October 30, 2018
IntelBrief: Saudi Arabia Ineffective against Iran
President Donald Trump is seeking to minimize damage to U.S.-Saudi relations resulting from the planned October 2 killing in Istanbul of Jamal Khashoggi, a U.S.-based Saudi journalist and critic of Crown Prince Mohammad bin Salman Al Saud. One key argument the administration has used for downplaying the Saudi atrocity is that the Kingdom is vital to Washington’s efforts to isolate Iran and roll back its malign regional influence. However, particularly since MBS emerged as the Kingdom’s key policymaker in 2015, Riyadh has instead become more of a liability than a benefit to U.S. efforts against Iran. A series of drastic miscalculations and strategic blunders by MBS, perhaps instigated by the leaders of the United Arab Emirates (UAE), have strengthened, not weakened, Iran in the region.
MBS’s first major mistake was the decision in March 2015 to assemble an Arab coalition to battle the Zaidi Shia Houthi movement in Yemen, a faction which at the time was only loosely allied with Iran. The Saudi command predicted that the war would be won in three weeks. Three and a half years later, the stalemated war has led to thousands of civilian casualties and a humanitarian disaster, and the Houthis are well financed and supplied by Iran, including with short range ballistic missiles that they’ve fired on the Kingdom, as well as the UAE.

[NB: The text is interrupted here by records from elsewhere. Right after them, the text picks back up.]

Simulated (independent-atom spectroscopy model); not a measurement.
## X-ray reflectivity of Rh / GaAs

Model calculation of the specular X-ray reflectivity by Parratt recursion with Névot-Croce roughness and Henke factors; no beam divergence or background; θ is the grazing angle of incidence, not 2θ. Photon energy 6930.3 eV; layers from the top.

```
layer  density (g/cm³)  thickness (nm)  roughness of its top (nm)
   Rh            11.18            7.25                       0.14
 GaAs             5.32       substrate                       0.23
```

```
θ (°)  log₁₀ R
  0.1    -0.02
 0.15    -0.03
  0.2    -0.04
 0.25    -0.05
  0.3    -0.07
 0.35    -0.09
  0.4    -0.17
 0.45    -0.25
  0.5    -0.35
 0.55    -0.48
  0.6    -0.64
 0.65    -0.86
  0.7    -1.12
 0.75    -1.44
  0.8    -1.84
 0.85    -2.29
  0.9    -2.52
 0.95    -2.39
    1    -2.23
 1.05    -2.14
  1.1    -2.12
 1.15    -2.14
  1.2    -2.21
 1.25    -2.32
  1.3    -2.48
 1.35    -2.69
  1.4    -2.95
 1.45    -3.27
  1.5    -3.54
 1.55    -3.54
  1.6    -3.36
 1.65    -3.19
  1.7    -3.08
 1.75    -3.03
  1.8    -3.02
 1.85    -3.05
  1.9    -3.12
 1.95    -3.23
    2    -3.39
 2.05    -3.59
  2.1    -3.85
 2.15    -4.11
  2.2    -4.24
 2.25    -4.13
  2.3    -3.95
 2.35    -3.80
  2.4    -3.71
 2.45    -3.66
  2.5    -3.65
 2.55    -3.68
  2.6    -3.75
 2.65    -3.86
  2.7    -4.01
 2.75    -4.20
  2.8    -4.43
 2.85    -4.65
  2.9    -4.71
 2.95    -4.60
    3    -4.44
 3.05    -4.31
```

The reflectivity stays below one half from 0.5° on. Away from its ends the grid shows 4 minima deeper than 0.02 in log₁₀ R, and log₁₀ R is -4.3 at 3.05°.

In June 2017, MBS and UAE leaders fractured the one Arab alliance that stood as a bulwark against Iranian influence in the Persian Gulf – the Gulf Cooperation Council (GCC: Saudi Arabia, Kuwait, UAE, Bahrain, Qatar, and Oman). Saudi Arabia and the UAE launched an effort to isolate Qatar, largely over Doha’s support for moderate and politically-focused Islamist movements such as the Muslim Brotherhood, which as a principle, eschews violence. The rift remains unresolved because MBS and his UAE partners insist that Qatar accede to all of their demands, however unrealistic. The dispute has repeatedly delayed the administration from holding a U.S.-GCC summit intended to formally unveil a coalition, termed the “Middle East Strategic Alliance” (MESA), centered on the GCC, as well as Egypt and Jordan.
In late 2017, MBS had Lebanon’s Prime Minister Saad Hariri virtually imprisoned during a visit to Saudi Arabia, which has been a backer of Hariri’s faction and his family. The Saudis pressured Hariri to resign and blame his resignation on Iran and Iran’s main regional proxy, Lebanese Hezbollah, which is the most powerful armed faction in Lebanon. Instead of triggering an anticipated backlash in Lebanon against Hezbollah, the ploy resulted in a clamor in Lebanon for Hariri to rescind his resignation. Hezbollah allies subsequently gained seats in May 2018 parliamentary elections.
Saudi policies have similarly failed to weaken Iranian influence in Syria or Iraq. The rift within the GCC left the Gulf states unable to unify the Syrian opposition to counter the Russian and Iranian support that helped facilitate Assad’s consolidation of power, even in the face of grievous human rights abuses and numerous violations of international law, including the use of chemical weapons against the Syrian civilian population. Saudi outreach to factions in Iraq was not sufficient to extract those factions, or Iraq more generally, from Iran’s political orbit. The net effect of the policies of MBS and his regional supporters has been to entrench, rather than reduce, Iran’s regional influence, the exact opposite of what the Trump administration expected from its investment in MBS.